Frontex: More immigrants are dying off Libyan shores due to overcrowded boats

Migrants arrive in the port of Messina after a rescue operation at see on April 18, 2015 in Sicily. A surge of migrants pouring into Europe from across the Mediterranean won’t end before chaos in Libya is controlled, Italy’s prime minister said yesterday, as the Vatican condemned a deadly clash between Muslim and Christian refugees on one boat. Italian authorities have rescued more than 11,000 migrants making the often deadly voyage from North Africa in the past six days, with hundreds more expected, the coastguard said. AFP PHOTO / GIOVANNI ISOLINO[Photo credit should read GIOVANNI ISOLINO/AFP/Getty Images]
The EU’s border agency, Frontex, says more people are dying at sea because boats disembarking from Libya are dangerously overloaded, EUObserver reported.

Speaking to MEPs on Wednesday (12 July), Frontex executive director Fabrice Leggeri said that the crowded conditions are among the reasons behind the high number of drownings, it added.

“There are now approximately 170 migrants per boat, per dinghy, while two years ago there used to be approximately 90 migrants on board,” he said.

The comment follows a stinging inquiry report by the UK House of Lords, also released Wednesday, which says the EU naval mission Sophia, to seize migrant vessels, is contributing to a spike in deaths, EUObserver indicated.

Given the seizures, smugglers and traffickers appear to have resorted to using more unseaworthy rubber dinghies out of fear of losing better-equipped wooden boats. Dinghies now account for 70 percent of all boats leaving the Libyan coast.

Leggeri noted cases where smugglers remove outboard motors and then set the boats adrift. Others are simply towed out before being left behind, according to EUObserver.
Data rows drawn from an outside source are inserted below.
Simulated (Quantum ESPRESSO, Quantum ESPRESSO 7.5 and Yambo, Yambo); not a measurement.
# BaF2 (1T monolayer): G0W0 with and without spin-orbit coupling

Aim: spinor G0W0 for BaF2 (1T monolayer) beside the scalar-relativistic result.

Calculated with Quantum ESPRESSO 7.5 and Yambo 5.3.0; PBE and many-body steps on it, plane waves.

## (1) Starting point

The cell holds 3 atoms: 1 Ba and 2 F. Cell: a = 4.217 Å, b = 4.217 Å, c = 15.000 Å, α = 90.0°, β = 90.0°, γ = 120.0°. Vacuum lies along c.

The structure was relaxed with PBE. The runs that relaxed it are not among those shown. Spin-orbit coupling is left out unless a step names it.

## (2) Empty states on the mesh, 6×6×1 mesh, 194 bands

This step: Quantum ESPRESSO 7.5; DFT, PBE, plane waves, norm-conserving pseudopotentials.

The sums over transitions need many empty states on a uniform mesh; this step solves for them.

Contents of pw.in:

“They have no food, they have no drinking water, they have no fuel,” he said. Over 181,000 crossed the same route last year – up from 153,000 in 2015.

Other EU rescue missions, coordinated by Frontex, operate up until the southern edge of Malta’s vast search and rescue zone. The limit has, in part, pushed NGOs and charities to carry out rescues much closer to the Libyan coastline. Most people are plucked from the sea within 20 nautical miles of the Libyan coast, and sometimes even closer, EUObserver wrote.